Fat Bear's Reel

March 3rd, 2016
contra
When I first learned how to write contra dances I was very excited about it, and wrote several really bad dances. I had so many ideas I wanted to pack in, and a very poor sense of what worked as a dance, with results like you would expect. Then over time my desire for novelty cooled off to where now I'm really quite happy calling and dancing the same (excellent) standard dances you see everywhere. In between, though, I wrote a dance that I think has stood up well:

Fat Bear's Reel
Jeff Kaufman (9/06)

Becket

A1 (4) Slice left to progress
(12) Give and take to the gents site (new neighbor), swing
A2 (8) Ladies chain (to partner)
(8) Star left 1x (hands across)
B1 (8) Gents start half a hey by the left
(8) Gypsy partner right 1.5
B2 (8) Gents start half a hey by the left
(8) Partner swing

(You can see Angela DeCarlis calling this to Nightwatch at the Dancing with the GODs weekend: video. [1])
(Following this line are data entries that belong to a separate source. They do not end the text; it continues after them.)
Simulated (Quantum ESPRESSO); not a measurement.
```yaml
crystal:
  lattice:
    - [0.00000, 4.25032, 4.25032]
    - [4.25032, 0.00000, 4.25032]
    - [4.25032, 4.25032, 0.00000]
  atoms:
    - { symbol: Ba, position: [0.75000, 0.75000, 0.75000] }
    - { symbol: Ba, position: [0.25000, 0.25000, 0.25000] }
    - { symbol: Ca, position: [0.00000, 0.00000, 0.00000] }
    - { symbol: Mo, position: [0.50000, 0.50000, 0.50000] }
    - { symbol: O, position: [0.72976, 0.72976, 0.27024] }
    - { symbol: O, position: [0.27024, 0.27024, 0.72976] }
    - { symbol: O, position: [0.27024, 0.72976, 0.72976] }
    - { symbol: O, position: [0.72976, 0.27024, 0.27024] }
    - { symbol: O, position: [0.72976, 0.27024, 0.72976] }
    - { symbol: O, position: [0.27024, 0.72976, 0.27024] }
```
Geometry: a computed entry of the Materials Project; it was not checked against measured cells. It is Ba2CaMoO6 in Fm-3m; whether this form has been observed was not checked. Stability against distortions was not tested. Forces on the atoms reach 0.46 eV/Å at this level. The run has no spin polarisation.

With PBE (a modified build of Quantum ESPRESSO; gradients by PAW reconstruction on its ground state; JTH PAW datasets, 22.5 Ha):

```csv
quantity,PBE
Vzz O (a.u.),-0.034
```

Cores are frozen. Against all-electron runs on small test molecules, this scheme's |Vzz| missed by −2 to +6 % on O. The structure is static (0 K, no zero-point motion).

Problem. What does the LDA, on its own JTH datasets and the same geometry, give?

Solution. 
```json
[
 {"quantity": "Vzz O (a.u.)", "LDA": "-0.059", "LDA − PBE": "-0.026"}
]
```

What's funny to me, though, is that I don't really know how people started calling this dance! I put it up on my website when I wrote it in 2006. It sat there, alongside some dances that really didn't work at all [2], and in Michael Dyck apparently found it and added it to his Contradance Index. And now when I book callers for BIDA people I've never met sometimes say "oh, and I really like your dance, Fat Bear's Reel".

There are definitely some missing steps between "it got added to the index" and "people I don't know call it," and I'd be curious to know what those are. Who saw it in the index and thought it would be fun? Who noticed that the star-hey transition works best with a hands-across star and a pull-by?

(It looks like Chris Page found my Good Morning Mr. Sanders and wrote a variant, so maybe it was Chris who found it?)


[1] I'm also amused by the band playing AAGF over the A-part of Bus Stop near the end of their set, which I believe was a Free Raisins idea.

[2] A few years ago I took those dances down, since I really didn't want anyone to miss how non-functional they were and have a bad time calling them.